Published: March 5, 2007

Pam Benack-Smith got lucky at Log Bay last summer, but she didn’t even know it until a few days ago.

She got an e-mail from a co-worker at Glens Falls City Court, Andrea Hess, asking if Benack-Smith had lost a ring.

It turned out that her Hudson Falls High School class ring, which she had lost shortly after graduation, had been found in the shallow waters of Log Bay by a vacationing Long Island woman.

“This is the most bizarre thing that’s ever happened to me,” Benack-Smith said Friday.

The reunion of ring and finger took 37 years, a retiree’s hobby, a little detective work and a small-town coincidence or two.

The bauble’s journey started in 1970, when Benack-Smith graduated from Hudson Falls High School.

Like generations of teens before and since, she and her friends spent much of that summer hanging out on the Knapp Estate, partying, sunning themselves on the rocks and swimming in Log Bay.

Apparently, the ring slipped off her finger there in the water without her ever noticing.

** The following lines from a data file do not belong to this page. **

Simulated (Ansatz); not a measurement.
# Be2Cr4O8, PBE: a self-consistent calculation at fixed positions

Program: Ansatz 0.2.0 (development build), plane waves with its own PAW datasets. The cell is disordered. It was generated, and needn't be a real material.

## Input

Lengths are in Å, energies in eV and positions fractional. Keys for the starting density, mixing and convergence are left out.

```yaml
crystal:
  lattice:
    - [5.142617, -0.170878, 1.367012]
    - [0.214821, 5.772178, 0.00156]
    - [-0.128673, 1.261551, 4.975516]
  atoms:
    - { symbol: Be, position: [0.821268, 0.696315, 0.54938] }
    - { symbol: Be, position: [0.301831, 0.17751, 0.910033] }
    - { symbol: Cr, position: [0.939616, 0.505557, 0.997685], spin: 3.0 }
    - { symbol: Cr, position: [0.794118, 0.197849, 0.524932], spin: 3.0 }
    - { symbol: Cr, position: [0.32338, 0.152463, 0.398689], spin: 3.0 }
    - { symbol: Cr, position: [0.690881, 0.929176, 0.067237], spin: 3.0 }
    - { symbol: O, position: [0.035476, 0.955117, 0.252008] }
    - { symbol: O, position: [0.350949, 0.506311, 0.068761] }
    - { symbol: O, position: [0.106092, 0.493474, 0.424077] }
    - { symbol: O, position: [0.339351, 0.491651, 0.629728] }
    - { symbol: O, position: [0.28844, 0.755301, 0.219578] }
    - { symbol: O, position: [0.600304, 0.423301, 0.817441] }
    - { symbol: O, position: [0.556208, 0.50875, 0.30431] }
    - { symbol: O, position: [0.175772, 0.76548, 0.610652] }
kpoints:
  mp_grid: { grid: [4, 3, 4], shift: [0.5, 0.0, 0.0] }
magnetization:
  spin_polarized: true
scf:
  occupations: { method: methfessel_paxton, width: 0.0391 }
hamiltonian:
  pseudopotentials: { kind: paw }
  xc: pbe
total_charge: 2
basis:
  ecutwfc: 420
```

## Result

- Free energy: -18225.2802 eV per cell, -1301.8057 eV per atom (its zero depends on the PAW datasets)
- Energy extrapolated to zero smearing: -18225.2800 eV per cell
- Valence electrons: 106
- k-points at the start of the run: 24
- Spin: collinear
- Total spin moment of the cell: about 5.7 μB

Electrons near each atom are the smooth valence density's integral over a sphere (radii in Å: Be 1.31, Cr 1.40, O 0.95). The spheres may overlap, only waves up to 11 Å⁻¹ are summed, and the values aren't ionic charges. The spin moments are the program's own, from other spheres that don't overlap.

There it sat until last summer, when retired teachers Ed and Patricia Bates of Smithtown, Long Island, were on one of their frequent trips to Lake George.

Patricia Bates scanned the water with the underwater metal detector she had bought as a gift for her husband and unearthed a gold ring with a green peridot stone.

It was a class ring inscribed with the name of the school and the year, and had the initials “PAB” engraved on the inside.

“I didn’t even know where Hudson Falls was,” Bates said in a recent telephone interview. She looked the school up on the Internet and left a message on the voice mail over the summer, leaving her contact information.

When school started again, it so happened that one of the office employees was married to John Murray, a member of the Class of 1970.

He looked through his yearbook and saw that Pam Benack was the only girl with the initials “P.B.”

He called another former classmate, Rosemary Fallacaro, who had headed the reunion committee. Fallacaro knew that her niece, Hess, worked with Benack-Smith in the court office. She called her and told her to pass on the message to call Murray.

When Benack-Smith called, Murray asked her initials. When she told him they were “P.A.B.,” he told her about the sunken treasure Bates had discovered.

Benack-Smith was floored by the unlikelihood of her long-forgotten ring being discovered and by Bates’ thoughtfulness.

“She didn’t have to do that,” Benack-Smith said. “She could have just pawned it.”

Bates said she hoped someone would do the same for her in a similar situation.

To show her appreciation, Benack-Smith asked the Bateses to join her and her husband for breakfast at Steve’s Place when they came into town. The Bateses are building a home in Bolton, where they’ve decided to move permanently.

Bates said she was surprised to see that the ring still fit after so many years. In fact, it was a little big.

Benack-Smith thinks of it as a lucky ring now, and carries it around in a plastic bag, since it’s too loose to wear.

“I don’t want to lose it again,” she said.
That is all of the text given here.